Marriage in Love

     The last two days, I sat and looked at a computer screen, trying to think of an idea for a new blog post. Ha! Think, I can’t think, my brain tells me thinking hurts. I finally got it, I want to write about love and its common misconception with marriage. Society makes us feel like we must be married to be happy when some people are better off alone. Some people are better with themselves or need to be with themselves. There are usually three reasons why people get married. The first is religion. The second is family and the third is because they can’t be alone with themselves for more than an hour. I am being facetious, but you get my point, can’t be alone with themselves. So, let’s dive into it!

                Religion is a big thing around the world, here in the US it’s a huge thing in the southern states. I won’t go into too much about religion, but it seems to fuel a lot of people’s reactions and actions. Some people treat people a certain way because of it. Religion is controversial and even if I have faith and believe in God, the next person might not or be in another religion. I am not here to say which one is right or if any of them are right to begin with. I know in some cultures; marriage is something everyone does and if you don’t get married it is highly disgraceful. There are even cultures that have arranged marriages. An arranged marriage is where two people are forced to be married because of their families wishes. I think it may have to do with social status but didn’t research much about it. In my opinion, I think marriage and religion go hand in hand for obvious reasons, but I also think it should be ultimately up to the person if they want to be married or not. Marriage isn’t for everyone. That’s where family comes in, they typically help with the decisions to want to be married as well.

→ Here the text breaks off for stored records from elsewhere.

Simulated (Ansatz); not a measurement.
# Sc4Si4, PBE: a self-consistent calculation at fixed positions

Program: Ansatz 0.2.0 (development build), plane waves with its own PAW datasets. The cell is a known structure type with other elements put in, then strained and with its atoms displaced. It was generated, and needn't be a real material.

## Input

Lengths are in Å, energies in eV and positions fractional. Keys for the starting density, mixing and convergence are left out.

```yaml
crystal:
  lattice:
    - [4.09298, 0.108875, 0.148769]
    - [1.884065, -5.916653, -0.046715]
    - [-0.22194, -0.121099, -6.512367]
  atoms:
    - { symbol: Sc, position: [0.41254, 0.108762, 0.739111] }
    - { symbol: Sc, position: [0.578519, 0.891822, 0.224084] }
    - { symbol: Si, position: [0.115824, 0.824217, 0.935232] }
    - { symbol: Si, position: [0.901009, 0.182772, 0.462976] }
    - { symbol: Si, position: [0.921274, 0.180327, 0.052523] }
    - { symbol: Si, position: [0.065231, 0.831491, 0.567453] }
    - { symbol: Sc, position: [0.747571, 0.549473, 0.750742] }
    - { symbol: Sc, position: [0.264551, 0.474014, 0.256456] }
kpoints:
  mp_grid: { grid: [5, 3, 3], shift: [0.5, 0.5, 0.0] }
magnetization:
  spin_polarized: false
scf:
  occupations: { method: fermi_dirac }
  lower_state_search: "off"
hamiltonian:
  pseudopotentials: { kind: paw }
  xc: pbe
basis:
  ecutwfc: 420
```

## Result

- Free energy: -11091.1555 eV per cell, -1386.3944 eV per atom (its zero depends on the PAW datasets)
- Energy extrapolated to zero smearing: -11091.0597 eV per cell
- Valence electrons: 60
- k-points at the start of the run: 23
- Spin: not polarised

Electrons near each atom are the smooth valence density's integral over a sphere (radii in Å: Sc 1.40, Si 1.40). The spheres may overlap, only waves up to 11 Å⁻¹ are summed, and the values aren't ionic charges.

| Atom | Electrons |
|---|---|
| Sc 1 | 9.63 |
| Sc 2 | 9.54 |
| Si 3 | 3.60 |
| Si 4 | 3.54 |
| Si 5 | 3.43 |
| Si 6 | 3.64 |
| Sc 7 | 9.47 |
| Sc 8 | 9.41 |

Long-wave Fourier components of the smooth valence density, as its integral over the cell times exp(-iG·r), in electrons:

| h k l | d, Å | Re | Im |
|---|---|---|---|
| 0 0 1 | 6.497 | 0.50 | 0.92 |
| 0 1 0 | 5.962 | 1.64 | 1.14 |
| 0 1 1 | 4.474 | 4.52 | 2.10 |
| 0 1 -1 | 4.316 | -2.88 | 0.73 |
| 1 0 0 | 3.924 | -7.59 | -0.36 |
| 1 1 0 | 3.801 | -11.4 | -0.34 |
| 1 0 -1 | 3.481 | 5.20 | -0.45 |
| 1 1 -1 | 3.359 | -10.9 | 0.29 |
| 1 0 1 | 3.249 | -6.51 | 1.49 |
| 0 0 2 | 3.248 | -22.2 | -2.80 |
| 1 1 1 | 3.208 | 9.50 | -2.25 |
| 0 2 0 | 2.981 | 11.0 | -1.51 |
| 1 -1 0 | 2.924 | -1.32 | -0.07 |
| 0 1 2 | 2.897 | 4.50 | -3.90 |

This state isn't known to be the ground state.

                Family can be everything to some people, but when it comes to a person you are spending the rest of your life with, I think family should stay out of it. In a lot of families, they expect the person to grow up, find someone and marry them. That’s it to the point. I’ll bring it back to religion, a lot of Catholic or Christian families believe it’s a sin to have sex before marriage.  Welp, I definitely am the biggest sinner. I know that it is against religion to do this but why wouldn’t you have sex before you’re married? Yes, sex isn’t everything, but you need a sexual connection with someone you are going to marry. That’s my opinion obviously but to those who did wait, no judgement here and I understand why you did. I would never judge someone for their decisions that’s not my job or point in my post. I am just stating an opinion and do not wish to offend anyone reading but realistically not even testing your sexual relationship with someone can lead to a resentful marriage. I know that some people are less sexual than others, but everyone needs sex, and you can’t pretend that you don’t. Shit some people get married just because of the sex, which is fucking stupid but hey we all can’t think logically with some good penis or vagina. The motivation from family can be hard to deal with sometimes. They have good intentions but can force you into something in certain religions make it difficult to end. Cough Catholics cough, sorry I can be a little forward in my opinions but its true. They make getting a divorce like the end of the world when there are people starving around the world. I think that’s a bigger problem in the world and a totally different topic. That leaves us with the last reason, the reality of being alone.

                I think I made this one for myself, because I’ve found that I am this way. I am not fully incapable of being alone, I just don’t want to be. Not when it is more fun having an adventure with someone else and not just yourself. There are some people who truly can’t be with themselves longer than a day. I am not that way. I definitely need my alone time and think everyone should have time like this. When you’re alone, you find time to see your needs and assess what it is you need from your partner or even a friend. In most cases, people who deal negatively with being alone, can’t stay single for more than a few weeks, shit days in some cases. I find in these people it steams from abandonment issues. Maybe a parent left and never came back, or their parent was there but not really there. Alcohol, drugs etc. In most cases with this the person has a sense of self sabotage and picks people just so they don’t have to be alone. To be honest, these are the types of people that would strive well with an arranged marriage but again my opinion. All these different theories but which one applies to you?

                In conclusion, did I just say in conclusion. Someone give me a fucking award, I am speaking properly, stating half assed facts to put on a political face. Please, there is nothing political about me. I may have left another reason out, but everyone has compromise whether it be in marriage or the person themselves. I want you to take a step back and look at why your married or why you’re getting married. Love is love. You can love anyone and anything, but do you really need a piece of paper to love someone? I don’t think so and feel society shouldn’t either. When you think about it, you only should be getting married because YOU want to. No one should be influencing that decision but you. Stay tuned for next week's post, "Love in a Modern World."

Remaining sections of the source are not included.